Caught by the River

Shadows and Reflections: Joe Devlin

Joe Devlin | 4th January 2020

It’s time once again for the annual series of postings we like to call Shadows and Reflections, in which our contributors and friends look back on the past twelve months. From Joe Devlin:

The year began with confirmation of dates for a solo show, my first since 2013, at Studio 2, Todmorden. We settled upon April 6th for the opening. The first three months of 2019 involved finalising the work for this. Here, an opportunity to extend thanks and support to Matthew Houlding for his exacting and meticulous approach, a continued, unwavering interest in the sculptures and his uncompromising drive to produce a carefully considered programme for the space. 

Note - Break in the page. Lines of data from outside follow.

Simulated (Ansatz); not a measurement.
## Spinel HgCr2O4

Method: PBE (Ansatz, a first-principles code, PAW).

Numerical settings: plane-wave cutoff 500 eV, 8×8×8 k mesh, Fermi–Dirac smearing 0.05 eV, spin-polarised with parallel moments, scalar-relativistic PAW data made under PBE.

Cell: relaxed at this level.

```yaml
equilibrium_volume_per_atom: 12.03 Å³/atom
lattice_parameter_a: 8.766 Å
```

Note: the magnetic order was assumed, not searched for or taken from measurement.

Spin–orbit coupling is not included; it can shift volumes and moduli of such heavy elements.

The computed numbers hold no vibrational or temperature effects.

I intend to focus on three exhibitions visited over the past twelve months – which were also packed with a number of brilliant live shows, engaging art and interesting events. Too numerous to mention in full here, but highlights of which, in no particular order, included  – Lee Patterson, Hen Ogledd, White Fence, Rhodri Davis, the Tusk festival, Julia Kent, everything I went to see at the Brudenell Social – Leeds, Trades club – Hebden Bridge and the White Hotel – Salford.

 Late April we made our way from Manchester to Blackburn, for the preview of Dean Hughes’s work held at PRISM gallery. This a precursor to his London exhibition at Laure Genillard. It consisted of a number of subtle, small-scale objects made from a variety of everyday materials, including hole punch pieces, sunken floorboards and shelves and boxes constructed from the grey cardboard backings of writing pads. 

Process is paramount to Hughes, summed up in the following statement – “It’s important that the works have a connection to my hand, I don’t feel comfortable with things bigger than my hand. I prefer to make things by hand; they have to be made by me…I think that’s all artists have – the process of making things they don’t understand.” The slow train home affording ample time to ruminate upon the work, materiality and the act of making.

Early June, we attended the opening of Louise Giovanelli’s new paintings at Manchester Art Gallery, an exhibition I have revisited on numerous occasions. Her paintings, shown alongside early Renaissance panel paintings and a selection of contemporary works by Victor Man and Mark Manders, set up dialogues and revealed influences. The artist states – “the works are a gentle confrontation. They foreground sensorial possibilities, primarily visual – seeing into as opposed to projecting onto. They are not demands they are suggestions”. A generous, thoughtful and multi-layered show.

We found ourselves travelling deserted roads in August, through rods of rain under a bruise coloured sky, via the wild beauty of the forest of Galloway, a microcosm of Scotland, to Thornhill for our visit to Cample Line. Around two miles from our destination, just outside Penport, a hillside sandstone cairn came into view, pinecone in form, built to mark the new millennium by Andy Goldsworthy, sitting a stone’s throw from his Dumfriesshire home. The menhir shape of Dalarran Holm, seen earlier that day, echoed in this elevated work.

Upon arrival at the gallery, we met with Briony, offering us a much-welcomed cup of tea. Thrown into the mix, a chance encounter with an old friend, the artist Jonathan Owen, who had travelled down for the day from Edinburgh with his family to see the exhibitions. Two shows were on ‘Double Act’ by David Osbaldeston and ‘Farm Weeds’ by Charlie Hammond.

 The upstairs space consisted of a series of large-scale half-tone prints, each around two metres high and a sequence of smaller gouache paintings on pages from George Vasey’s ‘The Philosophy of Laughter and Smiling’. The larger prints, ‘Untitled (Generalised laughter series)’, sat in pairs, like huge open tomes, every piece consisting of a propped ‘ruler’ with variation in pattern from one to the next, a system of signs, a different label or descriptor at the base of each, evolving from the artists interest in measurement and how this is applied to language. 

An amazing gallery housed in an old mill, in a stunning setting, Cample Line is a space with an ambitious programme well worth investigating. As we were leaving the grounds David arrived, we ended up sinking drinks, served through a small hatch, in a Moniaive beer garden together, the music festival occurring in the neighbouring pub providing the perfect backdrop.

A period that attests to the pertinence of continued engagement with ideas, especially those determined by inner logic. The value of a community that quietly espouses poesis and propositions. Of relationships between things brought into the world that would not ordinarily exist, the recurrence of the artists’ hand, the need to make and consider. Of not knowing and discovering through play and process.